In his graphic work and in some of his paintings, Ensor like to draw on cartoonish illustration styles of the late 19th century. That helps to account for the manic draughtmanship of his masterpiece, Christ’s Entry Into Brussels in 1889. It’s a painting that has always made me think about the mad street riots that break out on South Park every so often, all those jerkily gesticulating townfolk. I wondered if the South Park guys ever consciously drew on it, or if for them it was just one more part of the primordial ooze of imagery we all have in our heads.
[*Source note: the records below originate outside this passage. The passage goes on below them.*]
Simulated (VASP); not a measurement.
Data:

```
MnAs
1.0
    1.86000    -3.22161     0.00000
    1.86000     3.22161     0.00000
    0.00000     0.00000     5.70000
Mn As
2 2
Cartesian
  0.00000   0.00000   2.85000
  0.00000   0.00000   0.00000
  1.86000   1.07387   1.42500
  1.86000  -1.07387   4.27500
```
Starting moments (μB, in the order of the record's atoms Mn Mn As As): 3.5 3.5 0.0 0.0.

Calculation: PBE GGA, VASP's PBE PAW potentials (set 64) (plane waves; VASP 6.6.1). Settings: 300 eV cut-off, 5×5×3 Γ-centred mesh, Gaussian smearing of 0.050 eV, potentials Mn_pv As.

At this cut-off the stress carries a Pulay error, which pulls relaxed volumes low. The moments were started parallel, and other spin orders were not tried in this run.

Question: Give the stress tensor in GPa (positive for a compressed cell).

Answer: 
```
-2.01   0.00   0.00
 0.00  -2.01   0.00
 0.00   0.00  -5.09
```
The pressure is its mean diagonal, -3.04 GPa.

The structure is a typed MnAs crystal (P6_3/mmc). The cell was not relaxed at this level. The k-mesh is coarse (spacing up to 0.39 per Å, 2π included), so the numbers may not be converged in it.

Which brought me back to Yellow Submarine. One thing that struck me when I first encountered it as a teenager in 1968 was the way it had absorbed and blended a whole range of artists and graphic styles I was only just discovering — Aubrey Beardsley prints, the little monsters in Hieronymous Bosch, the French illustrators who created that Victorian high tech look for Jules Verne’s novels, Tenniel’s illustrations for the Alice books. It was a lot to look at and it made me realize how historic styles could have a lot of juice in them.

It’s often said that Edelmann became a big influence on Terry Gilliam’s animations for Monty Python. What he didn’t do was a spend a lifetime turning out Yellow Submarine imitations, and so avoided the Peter Max formula trap. It may be that he only produced one truly lasting work, but it’s a doozy.